Greats Maurice Greene and Gail Devers have been among the latest inductees to the National Track and Field Hall of Fame as announced by US Track and Field earlier in the week, formally admitted into the halls of the very great American athletes of all time.

‘Mo’ won four global titles over 100 and 200m from 1997 through to 2001 and crowned an illustrious sprint career with a convincing Olympic title over the short dash in Sydney 2000, holding off Trinidadian teammate Ato Boldon.

He was very much invincible and dominated the 100m scene in particular like very few in history during those golden five seasons, holding the world record with 9.79 secs set in Athens in 1999 (0.1m/sec) before the Jamaicans took over.

Greene blows away the challenge of Tim Montgomery to win the 100m in 9.82 secs despite limping over the last 15m or so in Edmonton 2001

Despite ongoing serious injury problems following 2001, he managed to stretch his medal-winning streak into Athens 2004 where he got Olympic bronze in a blanket finish thriller snatched by Justin Gatlin at the death. He still owns the 60m world record indoors at a daunting 6.39 secs.

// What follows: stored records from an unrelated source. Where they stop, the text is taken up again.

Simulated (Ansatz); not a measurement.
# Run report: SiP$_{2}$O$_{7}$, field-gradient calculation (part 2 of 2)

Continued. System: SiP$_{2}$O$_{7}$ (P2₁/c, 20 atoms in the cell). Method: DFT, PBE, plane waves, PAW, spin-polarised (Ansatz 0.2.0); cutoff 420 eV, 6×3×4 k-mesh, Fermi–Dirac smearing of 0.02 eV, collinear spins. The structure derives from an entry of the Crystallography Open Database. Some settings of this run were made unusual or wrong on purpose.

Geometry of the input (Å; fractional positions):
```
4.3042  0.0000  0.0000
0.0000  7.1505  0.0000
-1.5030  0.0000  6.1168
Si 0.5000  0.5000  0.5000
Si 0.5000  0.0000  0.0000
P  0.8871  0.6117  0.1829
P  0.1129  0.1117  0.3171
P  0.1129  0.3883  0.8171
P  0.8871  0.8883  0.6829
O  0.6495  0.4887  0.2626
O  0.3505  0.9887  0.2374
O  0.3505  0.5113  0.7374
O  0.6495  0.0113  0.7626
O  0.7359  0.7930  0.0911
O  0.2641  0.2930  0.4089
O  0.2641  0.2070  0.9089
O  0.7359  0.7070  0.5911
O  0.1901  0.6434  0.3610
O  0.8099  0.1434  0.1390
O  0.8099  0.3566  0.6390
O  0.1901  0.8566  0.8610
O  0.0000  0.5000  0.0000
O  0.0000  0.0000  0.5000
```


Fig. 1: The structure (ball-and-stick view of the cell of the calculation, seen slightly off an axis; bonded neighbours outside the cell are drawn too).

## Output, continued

Devers, for her part, was one of a special kind as she combined the flat and the hurdles 100m to the highest level like none else. Funnily enough, while she won two rather surprise Olympic titles over the dash on the trot, regarded as her ‘second’ event, she never got her hands on an Olympic medal of any colour in her speciatly, the hurdles.

Devers denies Merlene Ottey to the 100m global title by a fraction in a blistering 10.82 secs in Stuttgart 1993

She did claim, though, three world titles and two silvers therein spanning an amazing 10 years from 1991 in Tokyo to 2001 in Edmonton. On top of that, she collected four indoor global golds in either the flat or the hurdles 60m.